Public transit ridership is at 1956 levels, as people choose non-transit travel 97.7% of the time

March 11, 2014

An Associated Press story appearing in newspapers across the country trumpets that ridership on public transportation is about the same as it was in the 1950s, leading to enthusiastic “Transit ridership highest since 1956!” headlines.  However, the study failed to account for the growth in population, or to look at public transportation’s market share, the percentage of daily trips that are on transit.

In 1956, the United States had a population of 170 million people. In 2014 our country is home to 315 million people.  Population has increased by 85% since 1956, but public transit’s overall ridership remains unchanged.

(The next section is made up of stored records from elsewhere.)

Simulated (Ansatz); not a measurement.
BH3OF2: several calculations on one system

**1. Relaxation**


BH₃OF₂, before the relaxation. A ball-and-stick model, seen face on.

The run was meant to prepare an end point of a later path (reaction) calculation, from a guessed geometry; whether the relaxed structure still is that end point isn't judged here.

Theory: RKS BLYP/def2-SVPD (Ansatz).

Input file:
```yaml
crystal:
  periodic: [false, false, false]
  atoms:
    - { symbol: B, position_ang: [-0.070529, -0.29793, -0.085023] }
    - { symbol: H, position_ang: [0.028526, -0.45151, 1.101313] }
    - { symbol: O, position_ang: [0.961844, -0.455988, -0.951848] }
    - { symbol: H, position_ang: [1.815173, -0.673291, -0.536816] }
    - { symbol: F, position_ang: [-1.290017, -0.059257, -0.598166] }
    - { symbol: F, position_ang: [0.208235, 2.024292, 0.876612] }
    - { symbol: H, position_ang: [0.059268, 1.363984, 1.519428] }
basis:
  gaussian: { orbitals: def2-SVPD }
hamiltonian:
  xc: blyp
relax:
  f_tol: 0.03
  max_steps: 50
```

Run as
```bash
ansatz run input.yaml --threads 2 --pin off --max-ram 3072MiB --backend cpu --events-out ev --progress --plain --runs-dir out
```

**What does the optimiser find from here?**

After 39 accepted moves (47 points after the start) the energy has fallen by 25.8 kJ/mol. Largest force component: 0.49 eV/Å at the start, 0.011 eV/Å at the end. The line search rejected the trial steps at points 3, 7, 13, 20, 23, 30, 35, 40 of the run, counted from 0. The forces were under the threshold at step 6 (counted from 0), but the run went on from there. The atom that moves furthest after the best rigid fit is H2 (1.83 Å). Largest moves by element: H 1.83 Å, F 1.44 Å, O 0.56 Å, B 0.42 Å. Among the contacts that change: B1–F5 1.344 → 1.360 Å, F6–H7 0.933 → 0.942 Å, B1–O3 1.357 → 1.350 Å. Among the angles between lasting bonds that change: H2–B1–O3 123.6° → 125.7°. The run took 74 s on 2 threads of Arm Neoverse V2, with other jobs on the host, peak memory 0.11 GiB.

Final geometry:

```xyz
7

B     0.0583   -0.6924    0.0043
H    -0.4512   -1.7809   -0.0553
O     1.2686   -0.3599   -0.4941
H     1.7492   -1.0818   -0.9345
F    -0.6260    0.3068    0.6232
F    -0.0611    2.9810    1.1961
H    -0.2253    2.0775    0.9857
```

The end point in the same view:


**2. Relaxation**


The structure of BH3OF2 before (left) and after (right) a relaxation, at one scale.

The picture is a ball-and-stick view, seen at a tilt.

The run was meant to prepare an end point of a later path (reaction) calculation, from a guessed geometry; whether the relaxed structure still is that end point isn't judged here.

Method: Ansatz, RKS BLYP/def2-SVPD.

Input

Also, in 1956, Vehicle Miles Traveled (VMT) in the U.S. was 237 billion miles.  In 2012, it was 2,954 billion miles, a 1,150% growth in the number of miles people travel.  While public transit ridership is at the 1950s level of ridership, transit trips as a percentage of total trips declined dramatically. The Federal Highway Administration reports the average household takes 3,466 total person trips in a year.  Of those trips, only 66 are on transit, equal to less than 2% of household trip demand. In Washington state, transit ridership accounts for approximately 2.3% of total trips made by the public.  

While the Associated Press thinks its news that total transit ridership is at 1956 levels, when people leave their homes today, they choose a non-public transit form of travel 97.7% of the time.

The article was based on a press release from the American Public Transportation Association. The study says that ridership on public transportation in the U.S. grew by 115.2 million trips last year. However, New York’s subway system carried 106.3 million of those additional trips. 8.9 million trips were added in the rest of the nation combined, amounting to a growth of .1% in public transportation ridership outside of New York’s subway system.